You can't do it the way you imagine because you cannot call derived virtual functions from within the base class constructor—the object is not yet of the derived type. But you don't need to do this.

Calling PrintStartMessage after MyBase construction

Let's assume that you want to do something like this:

class MyBase {
public:
    virtual void PrintStartMessage() = 0;
    MyBase() {
        printf("Doing MyBase initialization...\n");
        PrintStartMessage(); // ⚠ UB: pure virtual function call ⚠
    }
};

class Derived : public MyBase {
public:
    virtual void PrintStartMessage() { printf("Starting Derived!!!\n"); }
};

The desired execution trace would be:

Doing MyBase initialization...
Starting Derived!!!

But this is what constructors are for! Just scrap the virtual function and make the constructor of the derived to do the job!

class MyBase {
public:
    MyBase() { printf("Doing MyBase initialization...\n"); }
};

class Derived : public MyBase {
public:
    Derived() { printf("Starting Derived!!!\n"); }
};

The output is, well, what we would expect:

Doing MyBase initialization...
Starting Derived!!!

This doesn't enforce the derived classes to explicitly implement the PrintStartMessage functionality though. But on the other hand, think twice whether it is at all necessary, as they otherwise can always provide an empty implementation anyway.

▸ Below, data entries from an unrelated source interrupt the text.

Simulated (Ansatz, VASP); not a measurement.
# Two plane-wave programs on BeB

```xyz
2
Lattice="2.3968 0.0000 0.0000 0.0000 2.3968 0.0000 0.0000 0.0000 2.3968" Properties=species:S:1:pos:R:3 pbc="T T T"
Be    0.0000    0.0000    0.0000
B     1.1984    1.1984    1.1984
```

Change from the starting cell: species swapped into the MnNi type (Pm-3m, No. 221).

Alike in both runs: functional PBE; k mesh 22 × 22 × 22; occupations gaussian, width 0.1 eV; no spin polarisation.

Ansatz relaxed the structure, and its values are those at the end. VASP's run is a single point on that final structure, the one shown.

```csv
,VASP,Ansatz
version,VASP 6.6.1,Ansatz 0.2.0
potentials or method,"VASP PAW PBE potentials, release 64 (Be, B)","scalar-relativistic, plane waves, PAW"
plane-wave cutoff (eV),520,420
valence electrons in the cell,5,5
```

Calling PrintStartMessage before MyBase construction

As said above, if you are to call PrintStartMessage before the Derived has been constructor, you cannot accomplish this because there is no yet a Derived object for PrintStartMessage to be called upon. It would make no sense to require PrintStartMessage to be a non-static member because it would have no access to any of the Derived data members.

A static function with factory function

Alternatively we can make it a static member like so:

class MyBase {
public:
    MyBase() {
        printf("Doing MyBase initialization...\n");
    }
};

class Derived : public MyBase {
public:
    static void PrintStartMessage() { printf("Derived specific message.\n"); }
};

A natural question arises of how it will be called?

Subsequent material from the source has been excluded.